For two years, gamers had been waiting for the follow-up to Doom and its sequel, Doom II, the most popular computer games of all time, with two million units sold and another estimated 20 million shareware versions installed around the world.
Largely thanks to Doom and Doom II, id took in $15.6m in revenue in 1995, and made millionaires out of the classic start-up company's three co-founders - John Carmack, the lead programmer; John Romero, programmer and game designer; and Adrian Carmack, computer artist - along with fellow owners Jay Wilbur, Kevin Cloud and Michael Abrash.
Doom's immense popularity had made it a part of America's cultural landscape - getting mentions on television shows - and expectations for its successor soon grew. id recruited key people from Bell Labs, America Online and Dreamworks to help them go one better than Doom. Abrash was lured from Microsoft, where his interest in 3D worlds (aka virtual reality) was not being encouraged. Then John Cash arrived for the job of making Quake robust for multiple players over a network. A lot of people want to blast monsters, and each other, over networks and, eventually, over the Internet.
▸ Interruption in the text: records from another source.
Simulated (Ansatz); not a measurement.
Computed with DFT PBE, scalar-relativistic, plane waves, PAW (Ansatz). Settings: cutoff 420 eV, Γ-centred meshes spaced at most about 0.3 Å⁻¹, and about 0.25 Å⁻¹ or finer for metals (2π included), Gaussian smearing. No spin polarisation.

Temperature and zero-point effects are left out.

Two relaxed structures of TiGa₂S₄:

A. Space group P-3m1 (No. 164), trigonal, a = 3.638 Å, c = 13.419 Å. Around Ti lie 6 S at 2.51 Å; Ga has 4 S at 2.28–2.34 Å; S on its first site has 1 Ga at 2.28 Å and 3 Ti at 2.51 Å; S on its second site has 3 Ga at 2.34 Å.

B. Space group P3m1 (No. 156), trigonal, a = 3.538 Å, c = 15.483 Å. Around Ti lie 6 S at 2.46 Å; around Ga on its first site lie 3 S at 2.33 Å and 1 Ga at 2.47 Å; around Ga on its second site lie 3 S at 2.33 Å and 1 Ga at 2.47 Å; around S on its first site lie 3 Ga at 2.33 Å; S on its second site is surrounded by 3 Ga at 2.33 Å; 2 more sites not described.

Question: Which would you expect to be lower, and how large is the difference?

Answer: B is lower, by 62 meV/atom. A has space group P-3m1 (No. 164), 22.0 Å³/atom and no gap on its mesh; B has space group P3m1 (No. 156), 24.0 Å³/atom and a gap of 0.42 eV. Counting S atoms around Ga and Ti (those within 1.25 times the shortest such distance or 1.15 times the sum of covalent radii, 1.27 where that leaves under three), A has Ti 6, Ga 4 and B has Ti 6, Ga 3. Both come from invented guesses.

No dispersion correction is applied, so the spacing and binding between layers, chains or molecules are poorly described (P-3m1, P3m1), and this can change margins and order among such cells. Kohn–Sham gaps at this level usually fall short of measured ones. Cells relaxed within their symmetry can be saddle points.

Even as Quake was being developed, id was getting millions of dollars in advance orders from software retailers. And this because of, rather than in spite of, its unorthodox marketing method.
"Beta testing" is the software industry's way of doing R&D on the cheap, but in the case of Quake it had a bigger role. The "engine test" last February, with the game's monsters missing or unfinished, was designed to show off Quake's new fast engine - the elaborate computer code created by John Carmack which brings Quake's virtual world to life.
But it also gave the diehard gamers something to chew upon, something to rant or rave about in newsgroups such as news:rec.games.computer. quake.misc, rgcq.announce and rcgq.editing. The diehards even devised their own "patches" to fill in gaps in the test version of Quake, and sent them in to id. The joke in the Mesquite HQ, when progress on Quake had slowed almost to a standstill, was: "We can let the rest of the world finish it for us."
The June shareware release on the Net, which contained about a third of the full game's levels, allowed more gamers to get started. You could test the gory axe and the super nail gun, blow up the zombies and Rottweilers and hunt for Chthon,the lava-dwelling beast.
Following Saturday's full release of Quake, the shareware available on the Internet now contains an encrypted copy of the complete game. If you like the shareware, you can call id Software, pay $45 and receive a PIN number to unlock the full game. Shareware is also being distributed with computer magazines, although these do not contain the encrypted game.
"We feel this inspires brand loyalty," says Jay Wilbur, chief executive and self-styled "biz guy" at id. He believes that kids who can't afford the whole game can at least have a good time with the shareware.
"It is the most open, honest way to market a new title to our customers," he says. "If people try the shareware and don't like it, we didn't want them spending their money anyway."
There is an expected fourth wave to Quake that accounts for id's apparent generosity. Third-party companies licensed the Doom code from id and sold their own add-on levels, inspired by hard-core players who took the game apart themselves, customised it by adding new levels, then shared them on the Internet. The game snowballed into something bigger than any one company could have designed. And while Quake's levels are harder to design than Doom's, the company knows that the fans are always up for a challenge.
If your typical diehard gamer is a nocturnal, pizza-eating longhair who listens to Alice In Chains and Nine Inch Nails on a Sony Discman at his desk, then the boys at id have plenty in common with their customers. Harnessing the competitive and imaginative aspects of the gamer's behaviour is id's masterstroke. Quake is a mishmash of influences, because several designers worked on it over two years.
Aztec, medieval, industrial and futuristic levels open on to each other. Your weapons are an odd mixture of Rambo and Beowulf. And the monsters are inspired by horror films as well as Dungeons & Dragons fantasies. The aim is to please both the strategist who likes a game lasting several years, and the adrenaline junkie with the half-hour lunch break.
Quake itself isn't a great advance on Doom, but the way it has been optimised for the mass market certainly is.